Sophie adored her father, an opera-loving tailor, whose legacy she carried on. She herself became a stupendous seamstress, sewing for wealthy women to make extra money. Decades later, at the age of 97, she made her only trip to New York, where she lived her dream of seeing the Metropolitan Opera perform Carmen.
Sophie married Hy, the boy next door, 85 years ago. They had two kids and two boarders, cramming the six of them into three small bedrooms. Both boarders became family (though one was already a cousin) and both attended her funeral.
My granny’s home was our extended family’s headquarters, the place where there was always soup on the stove and prakes (cabbage rolls) in the oven. You are what you eat, and Sophie Shinewald cooked and ate modestly and wholesomely.

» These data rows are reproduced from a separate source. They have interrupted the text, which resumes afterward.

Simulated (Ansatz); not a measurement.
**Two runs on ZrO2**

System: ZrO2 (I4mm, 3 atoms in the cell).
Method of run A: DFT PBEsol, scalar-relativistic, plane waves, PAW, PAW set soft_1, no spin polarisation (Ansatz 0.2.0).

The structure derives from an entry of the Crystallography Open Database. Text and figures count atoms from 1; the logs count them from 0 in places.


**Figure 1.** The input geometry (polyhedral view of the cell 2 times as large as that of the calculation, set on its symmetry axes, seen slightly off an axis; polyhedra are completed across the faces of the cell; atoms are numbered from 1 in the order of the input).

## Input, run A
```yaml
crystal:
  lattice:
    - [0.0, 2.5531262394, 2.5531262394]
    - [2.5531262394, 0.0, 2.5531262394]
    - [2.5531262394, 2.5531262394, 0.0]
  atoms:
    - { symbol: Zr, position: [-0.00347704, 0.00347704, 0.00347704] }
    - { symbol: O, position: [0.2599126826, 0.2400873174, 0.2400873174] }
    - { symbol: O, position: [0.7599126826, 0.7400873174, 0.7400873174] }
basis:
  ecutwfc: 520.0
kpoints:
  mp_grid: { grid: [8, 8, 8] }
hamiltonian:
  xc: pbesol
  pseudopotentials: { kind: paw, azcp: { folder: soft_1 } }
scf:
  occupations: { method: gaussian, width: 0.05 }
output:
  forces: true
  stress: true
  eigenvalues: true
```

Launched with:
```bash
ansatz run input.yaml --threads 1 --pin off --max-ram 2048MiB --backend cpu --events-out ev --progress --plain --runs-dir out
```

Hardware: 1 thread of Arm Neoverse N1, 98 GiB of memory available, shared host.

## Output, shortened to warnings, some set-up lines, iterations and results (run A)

Sophie and Hy worked hard, so hard that Hy’s health failed, but they owned their own home and, in 1958, visited their daughter, Jackie, in California, travelling there and back by bus. “It was a great holiday!” she wrote years later in her self-published autobiography.
My granny had a boundless energy, an insatiable curiosity and a small sense of adventure.
In the 1960s, they managed to visit family in England. Once there, they took a side trip to France, where they ascended the Eiffel Tower and had lunch. In the single greatest extravagance of his life, Hy ordered a bottle of wine, while Sophie looked out at the city. This was more than the little girl from the North End ever imagined, and she choked up every time she told the story.
A lifelong volunteer, my granny was still taking shifts at the Gwen Secter Centre at 103. For her efforts, she became the oldest person ever to win the Queen’s Diamond Jubilee Medal, but never once pinned it to her chest.
Sophie loved her two kids, six grandchildren and 15 great-grandchildren. She even completed a bar/bat mitzvah hat trick when she travelled to Calgary at the age of 100. Each time she saw her great-grandchildren, there was always a little gift or a bit of spending money for them. When we last saw her in August, a book of word puzzles was waiting.
My granny had a boundless energy, an insatiable curiosity and a small sense of adventure. After retiring from teaching, she took seniors courses at university, surfed the Internet ferociously and explored her city, first in her 1966 Plymouth Valiant, and then by bus. She played Brokeback Mountain for her geriatric movie group, beat a burglar out of her home with her handbag and walked herself to the ER while having a heart attack – because taxis were for rich people.
My granny was proudly Jewish, but not religious. However, once she moved across from Congregation Etz Chayim, the shul found a reliable volunteer whenever it was short for a minyan. And then there was Israel, where she travelled twice in her late 70s, to tour and volunteer. I was there then and have never seen my granny so happy, so proud or so fulfilled. For her, both Israel itself and her ability to visit it, were wonders.
Sophie Shinewald’s life was paradoxical. She never had much, but she had everything. Our culture is obsessed with money, status and image. My granny had none of those things. She didn’t understand them, and didn’t care. But she had what mattered – what ultimately matters to us all – and so she was happy – deeply, deeply happy, for 106 fantastic years. That is her dying lesson to us all.